Closed albertomercurio closed 3 weeks ago

albertomercurio commented 3 weeks ago

Hello,

as the title, it was surprising that float(Int32(1)) gives a Float64. Is there a reason behind this choice? Or is it just a bug?

I would have expected it to have maintained the same precision.

giordano commented 3 weeks ago

The float docstring makes no promise of keeping the same data size and the example shows an Int32 being converted to Float64, so this all seems to be on purpose.

chelate commented 3 weeks ago

Float32(2^32-1)-Float64(2^32-1) = 1.0, because of the exponent you need more float bits to represent integers to the same precision. Float32 only has 24 bits of fractional precision.

albertomercurio commented 3 weeks ago

Ok, but the same would hold for Int64, where the corresponding float would be a possible Float128 and so on. While here it seems that there is an exception.

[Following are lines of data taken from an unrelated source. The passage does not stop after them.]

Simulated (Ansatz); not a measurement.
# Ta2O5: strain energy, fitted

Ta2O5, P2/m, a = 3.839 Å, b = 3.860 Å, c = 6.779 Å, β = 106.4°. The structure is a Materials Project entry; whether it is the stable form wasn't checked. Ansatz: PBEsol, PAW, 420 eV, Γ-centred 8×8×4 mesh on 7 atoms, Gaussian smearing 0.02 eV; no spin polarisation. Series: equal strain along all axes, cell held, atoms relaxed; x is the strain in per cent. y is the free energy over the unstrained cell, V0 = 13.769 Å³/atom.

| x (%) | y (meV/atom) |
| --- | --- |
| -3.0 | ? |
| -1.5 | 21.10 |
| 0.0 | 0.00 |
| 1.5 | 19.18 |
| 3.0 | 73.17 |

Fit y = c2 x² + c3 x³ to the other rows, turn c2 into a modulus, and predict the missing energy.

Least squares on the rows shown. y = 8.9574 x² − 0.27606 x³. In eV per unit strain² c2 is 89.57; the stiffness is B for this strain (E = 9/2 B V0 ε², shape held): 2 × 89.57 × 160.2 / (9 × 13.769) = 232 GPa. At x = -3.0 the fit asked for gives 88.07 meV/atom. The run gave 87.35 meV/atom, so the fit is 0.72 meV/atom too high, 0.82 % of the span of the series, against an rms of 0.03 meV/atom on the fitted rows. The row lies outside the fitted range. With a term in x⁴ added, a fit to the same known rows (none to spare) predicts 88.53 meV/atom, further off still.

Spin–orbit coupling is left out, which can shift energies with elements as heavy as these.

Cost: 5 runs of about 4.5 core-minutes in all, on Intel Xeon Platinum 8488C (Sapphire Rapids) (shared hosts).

I have to define a function with very basic operations like +, *, /, exp, and I want to keep the same precision. But if I use Int32 as arguments, then I get Float64.

timholy commented 3 weeks ago

Julia doesn't have Float128 in Base (you need Quadmath.jl for that), and hardware support is not widespread.

Presumably the policy is: if we can represent it exactly using a type with hardware support, do so. So this is not an exceptional case. Moreover, this was all hashed out long ago and any changes now would be incredibly disruptive.

giordano commented 3 weeks ago

I'm not sure what you mean by "same precision" as there's little correlation between the the integer datatype and the floating point datatype (the range of numbers they can represent is different and the distance between consecutive numbers is in general different), apart from having the same size for their canonical representations. Besides, the change you suggest would be breaking.

If you really want to do that and don't want to wait for a hypothetical Julia v2.0 (and no assurance this idea will be accepted anyway), surely you can define a custom function which achieves what you want.